Some people go on vacation to sit on the beach or balcony and look at the ocean or the mountains while sipping wine, then going out to eat for every meal.
Susan and I have a different philosophy. We enjoy the scenery, but we prefer to hike through it rather than just admiring the view. And, though we provide local restaurants a modicum of business, when we stay somewhere with a kitchen, we cook.
Sometimes the two activities happily combine. One of our favorite hiking trails in Northeast Georgia is both wooded and interspersed by small creeks, an ideal habitat for mushrooms, including golden yellow chanterelles.
Chefs love the delicate flavor and pretty color of chanterelles, but rarely offer dishes that include them, because the mushrooms are particularly finicky about their locale. They need to be near the roots of certain trees and in particular types of soil if they are to thrive, which makes growing them commercially prohibitively expensive and time consuming.
So, whatever chanterelles chefs manage to get their hands on have been foraged from the woods and then very carefully cleaned, which makes them an expensive menu item.
Fortunately, foraging on public land is legal within reason, so we enjoy collecting a bagful and then adding them to our menu.
It turns out that the same conditions that support chanterelles are also hospitable for the Amanita verosa mushroom, also known as the “Destroying Angel.” Ingesting a single ounce is enough to kill an adult. We took pictures of those (or possibly one of its less potent but similar cousins) but left them where they were.
Both good and bad flourish in the same environment: one of them attractive and nutritious, the other appealing but deadly.
The metaphor is obvious: we live in a world where both good and evil can thrive. Making right choices about our own actions is crucial for personal as well as community wellbeing.
We also live in a world where obscenity masquerades as righteousness, a reminder that many people can and do twist biblical teachings to serve their own ends, however nefarious or selfish they might be.
Various columnists at Good Faith Media have been writing for years about the serious dangers of so-called “Christian” nationalism, often a front for a white supremacist agenda. On July 24, CNN ran a well-written article by John Blake on the same subject, observing that “an ‘imposter Christianity’ is threatening American Democracy.” It’s well worth reading.

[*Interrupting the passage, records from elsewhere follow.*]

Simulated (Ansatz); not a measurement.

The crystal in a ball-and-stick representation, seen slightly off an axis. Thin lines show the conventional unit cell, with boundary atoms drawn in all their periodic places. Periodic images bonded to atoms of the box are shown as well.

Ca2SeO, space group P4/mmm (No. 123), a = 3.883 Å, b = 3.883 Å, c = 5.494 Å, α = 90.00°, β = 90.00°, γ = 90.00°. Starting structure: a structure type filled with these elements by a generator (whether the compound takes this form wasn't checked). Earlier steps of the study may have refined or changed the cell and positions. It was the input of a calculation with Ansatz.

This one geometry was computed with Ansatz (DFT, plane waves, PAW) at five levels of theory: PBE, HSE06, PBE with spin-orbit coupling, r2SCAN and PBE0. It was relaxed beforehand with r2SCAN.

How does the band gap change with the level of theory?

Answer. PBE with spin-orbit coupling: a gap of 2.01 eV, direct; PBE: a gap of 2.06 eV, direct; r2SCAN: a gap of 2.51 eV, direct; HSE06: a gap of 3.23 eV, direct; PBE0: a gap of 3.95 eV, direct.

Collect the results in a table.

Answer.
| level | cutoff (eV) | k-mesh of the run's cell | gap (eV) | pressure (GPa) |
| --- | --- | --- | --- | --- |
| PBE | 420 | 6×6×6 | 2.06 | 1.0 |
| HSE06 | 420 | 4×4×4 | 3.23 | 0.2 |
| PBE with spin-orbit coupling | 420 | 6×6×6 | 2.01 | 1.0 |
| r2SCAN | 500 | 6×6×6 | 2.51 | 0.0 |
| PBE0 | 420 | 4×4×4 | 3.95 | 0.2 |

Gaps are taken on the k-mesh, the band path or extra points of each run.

The article mentioned efforts of BJC (Baptist Joint Committee for Religious Liberty), now in the third year of a Christians Against Christian Nationalism campaign.
Large-scale movements that support a perverted view of Jesus as an insurrection-supporting warrior are a matter of concern, but they are not the only disturbing claimant to Christianity. We’re also familiar with individuals who promote a warped version of the gospel for their own selfish ends.
Enter Lamor Miller-Whitehead, for example, a prosperity preacher in New York who delights in flashing his ill-gained worldly mammon by wearing designer-made suits and gaudy gold jewelry.
On Sunday, July 24, according to The Washington Post, as the self-proclaimed “bishop” was live-streaming a sermon to a congregation of 20-25 people, three armed men walked to the pulpit and robbed Miller-Whitehead of several heavy gold chains, his “bishop’s ring,” and other jewelry that he claims to be worth a million dollars.
Miller-Whitehead is now crying for the perpetrators to be caught and justice to be done. “I felt the demonic force,” he said. “I felt it push through the door.”
Speaking of ill forces pushing through the door, Miller-Whitehead himself has a history of convictions for identity theft and grand larceny.
The Root, an African-American oriented online magazine, reported on July 28 that Miller-Whitehead was sued during the past year by a woman who claims he grifted $90,000 from her, persuading her to transfer the money from her IRA to his personal checking account by promising that he would invest the money and buy a house for her.
Instead, he reportedly planned to use the money as a down payment toward a mansion for himself, which fortunately didn’t go through.
Claiming to be a follower of Jesus – pastor or no – while flaunting a million dollars’ worth of jewelry is an obscenity on the face of it, an ugly blot that obscures the truth of the gospel.
Fortunately, while the world and the woods are full of poisonous specimens, there are also plenty of good ones: both pastors and lay people who truly love God, seek to follow Jesus, and care more about helping others than about defending racial superiority or fattening their wallets.
Thank God for the chanterelles.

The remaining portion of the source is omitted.